2. Rush Limbaugh's audience has doubled and, in January alone, his program had booked 80% of all 2008 revenue.
3. Circulation for the last issue of conservative magazine National Review came in at a hair over 200,000. The historic baseline is about 150,000.
I Thought An EPD Was Some Kind Of Pregnancy Test. Early Payment Defaults (EPD) include FHA-Backed mortgages that go bad without a single payment. Many borrowers are defaulting as quickly as they take out the loans. In the past year alone, the number of borrowers who failed to make more than a single payment before defaulting on FHA-backed mortgages has nearly tripled, far outpacing the agency's overall growth in new loans. 9,200 of the loans insured by the FHA in the past two years have gone into default after no or only one payment.
Special Announcement: Now that we've learned that Obama's various economic/stimulus/bailout programs are chock full of rewards and relief for the fiscally undeserving, this website will henceforth refer to such programs as "No Deadbeat Left Behind."
Market Report: Stocks have lost $11 trillion in market value since October 2007.
Clarification: A few months ago, I wrote that Obama was Jimmy Carter 2. People thought I was referring to Jimmy Carter The Second. Based on what I've seen in the past few weeks, I must have meant Jimmy Carter Squared.

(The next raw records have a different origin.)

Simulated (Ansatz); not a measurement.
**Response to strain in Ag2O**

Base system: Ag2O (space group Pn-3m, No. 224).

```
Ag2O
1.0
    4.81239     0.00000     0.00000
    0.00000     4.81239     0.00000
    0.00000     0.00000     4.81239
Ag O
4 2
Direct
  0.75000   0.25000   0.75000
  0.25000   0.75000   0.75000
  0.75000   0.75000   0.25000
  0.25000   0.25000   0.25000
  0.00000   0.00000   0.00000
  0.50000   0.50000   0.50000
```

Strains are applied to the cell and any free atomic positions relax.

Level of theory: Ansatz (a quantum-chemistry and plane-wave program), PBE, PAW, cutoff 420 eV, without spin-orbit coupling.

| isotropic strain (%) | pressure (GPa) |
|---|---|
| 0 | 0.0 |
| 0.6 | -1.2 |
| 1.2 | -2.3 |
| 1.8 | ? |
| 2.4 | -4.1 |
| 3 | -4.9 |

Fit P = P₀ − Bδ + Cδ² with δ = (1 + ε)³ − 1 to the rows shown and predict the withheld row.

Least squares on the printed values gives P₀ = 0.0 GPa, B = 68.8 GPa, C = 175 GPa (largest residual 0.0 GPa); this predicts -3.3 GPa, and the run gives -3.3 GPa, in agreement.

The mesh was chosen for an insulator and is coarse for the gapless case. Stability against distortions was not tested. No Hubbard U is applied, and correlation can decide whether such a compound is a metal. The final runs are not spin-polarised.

Batboy Is A Business Genius. Who Knew? Douglas A. McIntyre of 24/7 has written, "In the future, the big daily newspaper and national weekly magazine will not be printed at all. They will exist on the internet, run by much smaller staffs. Hearst, which said it would close its Seattle paper, the Post-Intelligencer, has told some members of its staff that they may be candidates to create an online version of the paper as its print version is shuttered."
The Weekly World News ceased its print publication in 2007 and is available exclusively online. And is apparently doing ... (more >>>)
Swingin' At The Big House: Argus Hamilton has noted, "President Obama put a swing set on the south grounds of the White House for his kids last week. The last time there was a swing set at the White House, Monica Lewinsky pulled the plaster out of the Oval Office ceiling."
Quote Of The Day is from Margaret Thatcher: "The problem with socialism is that you eventually run out of other people's money."
Monday March 9, 2009
Tin Dream: Hemmings Auto Blog has reported that the founder of K-B Toys, Donald Kaufman, is selling his toy collection. He began collecting in 1950.
One item that caught my eye was a 16.5-inch long 'Dream Car' from 1950. I remember seeing this in stores during the period, selling new for less than two bucks. That was back in the days when the artwork on the box was spectacular and the product inside was ... ummmm ... less so. The lithographed tin Japanese-made car is expected to bring $3,000-3,500 at auction. (permalink)
Blind People To Run Movie Studio: Headline reads 'Obama Car Czars To Visit Detroit To Learn About Industry'.
Runnin' On Empty: A share of General Motors stock is now priced too low to buy a gallon of gasoline. Friday's closing price was $1.45/share; a gallon of regular around here averages $2.16 or so.
It's Ugly Out There: Here's a stunning statement from the Bureau of Labor Statistics: "In February, the number of persons who worked part time for economic reasons (sometimes referred to as involuntary part-time workers) rose by 787,000, reaching 8.6 million. The number of such workers rose by 3.7 million over the past 12 months. This category includes persons who would like to work full time but were working part time because their hours had been cut back or because they were unable to find full-time jobs."
In related news, unemployment has now risen to 8.1%, the highest since December, 1983.
Visualize The Deficit: How big is a trillion dollars? It's ten billion $100 dollar bills, corresponding to a stack of bills 740 miles high. If the bills were $1 bills, they'd form a stack 74,000 miles high.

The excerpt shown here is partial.